Born as an only child into an impoverished existence, I suppose there were several ways my life could have turned out, few of them pretty. By the time I left school at 16 I had lived in seventeen different places, been homeless three times…
Don’t ask me where my love of writing came from (certainly not the rest of my family), but it has always been there. When I went back to college at eighteen and then off to University, in English literature and creative writing I found my happy place. People ask whether or not you would go back and do it all again; I would, like a shot.
And - with some caveats - I’d make different choices. Wouldn’t we all?!
Fed-up with being poor, I gave up my love for literature to earn some money. Yes, it meant that subsequently I was always comfortable enough, but on reflection the price paid was too high: nearly forty years in an industry for which I now care little. Indeed, not just the industry but the whole money- and profit-driven commerciality of the workaday world.
That’s one decision I’d change. Because my writing suffered. For thirty years I wrote little of any ‘worth’.

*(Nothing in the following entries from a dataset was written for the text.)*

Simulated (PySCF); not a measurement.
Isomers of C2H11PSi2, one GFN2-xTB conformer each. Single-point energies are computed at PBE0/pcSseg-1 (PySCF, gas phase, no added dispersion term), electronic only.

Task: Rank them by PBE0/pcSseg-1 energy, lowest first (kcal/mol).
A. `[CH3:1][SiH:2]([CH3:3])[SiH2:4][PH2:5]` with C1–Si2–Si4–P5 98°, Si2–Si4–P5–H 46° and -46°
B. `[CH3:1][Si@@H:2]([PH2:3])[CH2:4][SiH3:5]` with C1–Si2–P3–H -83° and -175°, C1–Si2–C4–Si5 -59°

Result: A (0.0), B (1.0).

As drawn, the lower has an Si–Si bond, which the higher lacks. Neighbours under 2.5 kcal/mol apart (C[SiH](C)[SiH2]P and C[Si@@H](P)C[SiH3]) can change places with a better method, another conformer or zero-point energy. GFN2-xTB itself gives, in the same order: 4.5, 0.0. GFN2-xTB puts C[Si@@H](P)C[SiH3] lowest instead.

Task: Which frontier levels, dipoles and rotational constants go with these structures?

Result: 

Yet having said that, my 'professional life’ did give me a lot in return. I have to say that. I’ve travelled all over the world, spent periods living in Switzerland and Singapore. And now? A nice house and enough money in the bank to live.
And time to write.
For the last ten years or so I have been trying to make up for those lost years; to claw back all those things that are impossible to salvage: the novels I never wrote, the poems that never saw the light of day. My being prolific is driven by that, the desire to get as much of ‘me’ down on paper - and my world view I suppose - while I can.
Is it any wonder that I’m fascinated in how people relate to their histories, the decisions they make, the relationships they have. Our past informs our present and steers our future - whether we like it or not.
Call it an exorcism if you like, but all that is what drives me and my writing now. And the desire to share, to hold up a mirror - and in doing so perhaps to move or inspire just a little…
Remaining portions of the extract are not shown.